Scherzer: People don't appreciate how deceptive Patrick Corbin is

Chris Lingebach
May 16, 2019 - 6:06 pm

Patrick Corbin is in the midst of a brilliant first season for the Nationals, on a rotation that's really kept the club afloat through the first quarter of 2019.

Getting to watch him up close as he's pitched to a 4-1 record with a 2.91 ERA and 69 strikeouts through nine starts, fans maybe don't appreciate how deceptive Corbin can be, Max Scherzer tells Grant & Danny on 106.7 The Fan's 'On The Mound' presented by F.H. Furr.

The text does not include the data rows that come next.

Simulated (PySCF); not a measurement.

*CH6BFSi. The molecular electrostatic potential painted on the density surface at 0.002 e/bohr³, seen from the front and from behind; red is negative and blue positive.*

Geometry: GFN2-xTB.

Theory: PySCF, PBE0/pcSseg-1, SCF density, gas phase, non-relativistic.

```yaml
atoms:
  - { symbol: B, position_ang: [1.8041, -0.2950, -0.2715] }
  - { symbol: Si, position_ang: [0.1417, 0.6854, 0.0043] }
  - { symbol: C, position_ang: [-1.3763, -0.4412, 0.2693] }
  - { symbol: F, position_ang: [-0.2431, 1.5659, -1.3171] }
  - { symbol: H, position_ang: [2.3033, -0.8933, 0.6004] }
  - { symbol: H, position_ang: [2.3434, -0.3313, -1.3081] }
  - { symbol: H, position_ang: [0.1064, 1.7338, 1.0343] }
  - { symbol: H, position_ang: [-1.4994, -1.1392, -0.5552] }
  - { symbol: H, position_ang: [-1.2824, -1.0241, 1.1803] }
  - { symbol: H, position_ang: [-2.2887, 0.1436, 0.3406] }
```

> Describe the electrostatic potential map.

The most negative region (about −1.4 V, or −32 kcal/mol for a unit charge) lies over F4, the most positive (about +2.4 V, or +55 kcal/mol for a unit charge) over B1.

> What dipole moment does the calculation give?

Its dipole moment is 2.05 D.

"Getting to watch him pitch on a consistent basis," Scherzer said, "I think the thing that people don't appreciate as much is how deceptive he is, how deceptive he makes his fastball and slider look together, that the way he can pitch and the way he can locate both his pitches – both his fastball and his slider – that it just makes it so deceptive in that, I mean, you can just tell. Every hitter thinks they're swinging at a fastball and then they realize they're swinging at a slider."

Washington's top three starters – Corbin (69 – 8th), Stephen Strasburg (75 – 4th) and Scherzer (79 – 2nd) – are all top-10 in the Majors in strikeouts.

Corbin pitched another gem Wednesday against the Mets, allowing just one run on four hits and a walk, while fanning 11 batters over eight innings in the 5-1 Nationals win. It was the start of Washington's first two-game win streak since mid-April, when they took two straight at home against the Giants. Washington won again Thursday, a 7-6 outcome against the Mets, to win their first series in a month.

"That's his mechanics," Scherzer said of Corbin's deception. "The way he can just slightly throw across his body. It makes it really good, and then he has a changeup and a curve ball that really gives him a couple extra pitches to keep hitters off-balance a little bit and keep his sequences just off just a little bit as well.

"I think that's why we're seeing him throw the ball so well, because he's going out there and he's pitching deep into ball games, punching guys out and really putting up quality starts."

Paulsen brought up that Scherzer, despite his 2-4 record, may actually be having one of his better starts to a season.

"You've got a 3.64 ERA but you lead the league with a 2.24 FIP, basically the part of your ERA that you control: Fielding Independent Pitching," Paulsen said. "It's actually the best of your career, so the effect of the Earned Run Average that you have individually is better right now than it's ever been before. I don't think people would know that based on the record or the ERA. Is that something you're aware of, and what does that tell you?"

"You try to take everything into account," Scherzer said. "So there's been times where I've been getting hit and only numbers can't really tell the right picture. So you're probably never as good as you are and you're probably never as bad as you think you are.

"For me, I rule it by the process of how I'm executing pitches and there's been a few handful of offspeed pitches I've thrown this year where I just feel I can just execute better, where I'm actually trying to drive the ball into one specific area, there's been times where I've left it in the middle of the plate."

"But for me, the numbers will sort themselves out by the end of the year," he said. "Who knows what the FIP or the ERA? That's not what I'm worried about. I'm more worried about the execution of each pitch."

The Nats have averaged 4.4 runs scored per nine innings in Scherzer's nine starts. Asked if a lack of run support can lead pitchers to press versus situations where they have plenty of runs on the board, Scherzer refused to take the easy way out.

"I mean, that's such an illusion," he said. "That's only derived in your head, because when I go out there, I think every single time I take the mound, in that inning I want to put up a zero. So what changes because of the offense? Nothing. And so for me, whether the offense is there or not, you completely have to tune it out, because every single time you toe the rubber, your job is to put up a zero every single time, and so your job never changes because of the offense."

Asked for the difference between Derek Lilliquist and Paul Menhart, Scherzer was careful not to slight his former pitching coach.

"I mean it's just little things, and more things can just come about," he said. "You know, I've had so many pitching coaches over my career." 

"Obviously Derek was a great one and I learned from him and that was the relationship that I've always had," he said. "Really where I'm at with Paulie here is just getting on the same page and understanding what he sees in my mechanics and what adjustments we try to make, and just lean on him as the other set of eyes and ears for the things I'm trying to make adjustments on and trying to accomplish."